More tea ..

Another  “Tea Party” is set for the Morristown Green on the Fourth of July … The first tea party was on “tax day” — April 15.   That was during the week and during the primary campaign, so attendance was very good … On a holiday, you can expect attendance to be  sparse …

Christie up by 10

A poll by  Public Policy Polling shows Chris Christie leading Gov. Jon Corzine by a margin of 51 to 41 percent.

A key is the fact that Christie holds a wide lead over independents .. 60 to 26. That is very telling, Independents in NJ generally vote Democratic. The fact that so many are in Christie’s camp is a sure sign of the governor’s vulnerability.

Clearly, Corzine has work to do. 

The bridge is open

If you drive on Route 46 in Denville,  you know full well what bridge we are talking about …

I walked it this morning and the view was pretty nice of the highway. The idea  is to create a walking path for youngsters and adults as well who are using Gardner Field on the north side of the highway.

But it’s costly ($4.3 million) and ugly. There is a maze of ramps on each side and the bridge itself is caged, looking like something that you’d see in a prison work yard.

Is it THAT HARD to get people to come to work?

In Morris Township, officials are handing  out redeemable coupons to some workers as bonuses for them showing up for regular work duties. The coupons award bonus points and if you accumulate enough points, you can get an array of goods _ everything from appliances to jewelry.

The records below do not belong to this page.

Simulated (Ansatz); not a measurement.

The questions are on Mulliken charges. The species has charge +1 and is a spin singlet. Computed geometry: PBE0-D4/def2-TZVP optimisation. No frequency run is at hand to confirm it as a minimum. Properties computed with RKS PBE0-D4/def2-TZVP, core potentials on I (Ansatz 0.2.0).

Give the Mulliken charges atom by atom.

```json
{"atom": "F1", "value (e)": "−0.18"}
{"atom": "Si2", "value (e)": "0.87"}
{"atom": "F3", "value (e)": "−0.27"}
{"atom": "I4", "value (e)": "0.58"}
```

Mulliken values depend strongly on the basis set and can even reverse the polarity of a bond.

Workers get the coupons every two weeks to coincide with town pay periods.  


Mike Luther is starting early

Got an e-mail from a fellow who said campaign workers for Parsippany Mayor Michael Luther were at his door over the weekend.

Luther, it seems, faces a tough battle against what is a united Republican party.  So, starting early, one supposes, is the way to go .

The state's new budget

Here’s what the governor had to say about it:

For over six decades, New Jersey Governors and Legislators have talked about the need to make state government leaner. But for over six decades, the size and cost of government have continued to grow – until now. The budget I signed is $1.5 billion smaller than the first budget I signed in 2006 and is $4 billion smaller than last year’s budget, yet we have expanded my administration’s unequaled investment in direct property tax relief for working families – $7 billion in four years. We have proven that government can do more with less.”

There you have it, the governor’s campaign spiel for his reelection this fall … In essence, he’s saying that he made the tough decisions and made them well. His first task is not so much to attract independents or Republicans, but to bring disenchanted Democrats back in line. 

Rodney and Garrett stand apart

Reps Rodney P. Frelinghuysen and Scott Garrett were the only two members of Congress from New Jersey to oppose Friday’s bill to put caps on emissions from a variety of industrial plants.  This became known as Cap and Trade, because harmful emissions would be capped, but those involved could buy, in effect, a permit to pollute.

Garrett’s opposition is understandable and consistent wth his view that government should do little. But Frelinghuysen has had a pro-environmental record in the past. His opposition, which is out of step with the majority of House Republicans in his own party, is strange.